Petty squabbles like I see on the rest of this thread is a reason why a hobby that I liked has become something I am starting to hate. Crap like this stresses me out to the point that I want to start shooting up again. It's a hobby that you are suppose to enjoy.
i'm not sure what about this thread is stressing you out: from my perspective, it's one of the most useful threads i've seen recently on any of the
IE boards i go to.
But this hinges on the idea that game content IS there to be modded. For NWN or UT2004, both marketted as modding platforms, this might be true, but it seems most unlikely in the case of BG2. It seems, therefore, to come down to whether the creator has any objection to their content being altered.

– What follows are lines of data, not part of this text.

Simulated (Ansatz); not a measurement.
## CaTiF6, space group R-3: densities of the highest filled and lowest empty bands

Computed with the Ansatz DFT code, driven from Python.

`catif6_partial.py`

indeed. and we can safely imply that bioware have no objection (at the present time) cos there's many years of
BG/
BG2 modding already done - their past lack of complaints makes it a reasonable assumption they won't complain in the present. they may well have a brain-spasm and issue cease-and-desist orders in the future, but until then, implied consent is a valid presumption.
Whatever the case here, I find this discussion to be very helpful. I will probably spend the next year or so finishing my TC and it would be very discouraging to know that Bioware could stop me at any time.
even if they did have a brain-spasm, they not likely to get ownership of other ppl's work. there was a case earlier this year, which i've been trying unsuccessfully to find, where what we might call a primary copyright owner successfully sued a secondary copyright owner for ownership of all materials made using the primary material, but this is the only one i can think of (and it was a commercial case too, not a modding related case). it's more like, in the unlikely event that bioware ever cracked the shits with modding communities, that they'd pull a paramount;
ie, require us to stop making publicly available unauthorised material making use of their (bioware's) intellectual property. so yes: we could still distribute via IRC

.
If I don't lock my house, you don't have "implicit permission" to help yourself to what's in my fridge. (or, if you want to extend the analogy, if I don't call the cops on you just because I notice that your recycling bin has my cans of Coke in it--because it's not worth my time to summon a grand jury over it, irk me though it may.)
yr example misunderstands the basic distinction between real property and intelletual prperty. in brief:
- real property: is finite and scarce. so if i drink yr coke, you can't.
- intellectual property: is non-finite and non-scarce. if i modify yr mod, it doesn't reduce yr ability to use yr mod.
to quote more from a recent lawrence lessig article (available in full
here):
software in particular, and knowledge in general, is not like food: when I reveal to you how best to install Word on your computer, I don?t lose that ability myself.
the whole point of intellectual property law is to make IP scarce under specific conditions, usually as a means to encourage innovation. the upshot of all of which is, yes, we're infringing bioware's IP rights, but in light of their previous practice, and until such time as they revoke this permission, we can safely presume implied consent.
so, whilst i would wish to agree with jc (one of the main things you have to learn as a grad student is how to divorce yrself from yr work and from criticisms of that work) that:
I still say, if you publish it for the game, it is part of the game and, therefore, fair game for further modification. That has always been my policy about my own work and it is my policy about anybody else's, even though I typically don't, in fact, avail myself of the opportunity to mess with other mods (see the Solaufein "objections" I have created, which neither add nor modify Solaufein content.)
i can't - and i wonder how much you agree with it yrself, jc, given, as you say, you don't generally avail yrself of the opportunity? and i can't agree with it, because the injunction to contact the author of a mod prior to altering their work is not just a question of politness, it's at the heart of the question 'why do we mod?' - and that, as i said earlier in this thread, is in part because modding is a collaborative practice.
even when practiced entirely by individuals working alone, it's collaborative - as the process of bug-hunting, bug-fixing and compatability-ensuring demonstrates. because it's collaborative, we release bug-fixes and updated versions, we chastise ppl - like the infamous script troll - who claim other ppl's work as their own, and we look down upon ppl who abandon mods, dump unfinished mods into the community, or fail to address known bugs and issues in their mods. all of these things are part and parcel of collaborative working: they're esssentially a form of quality assurance.
all of which gets me back round to my initial point: that it's necessary, and not merely polite, to consult/ inform/ get permission from authors of existing material prior to altering it - because informed and willing consent is a basic premise of any collaborative enterprise.
Edited by seanas, 31 August 2005 - 06:23 AM.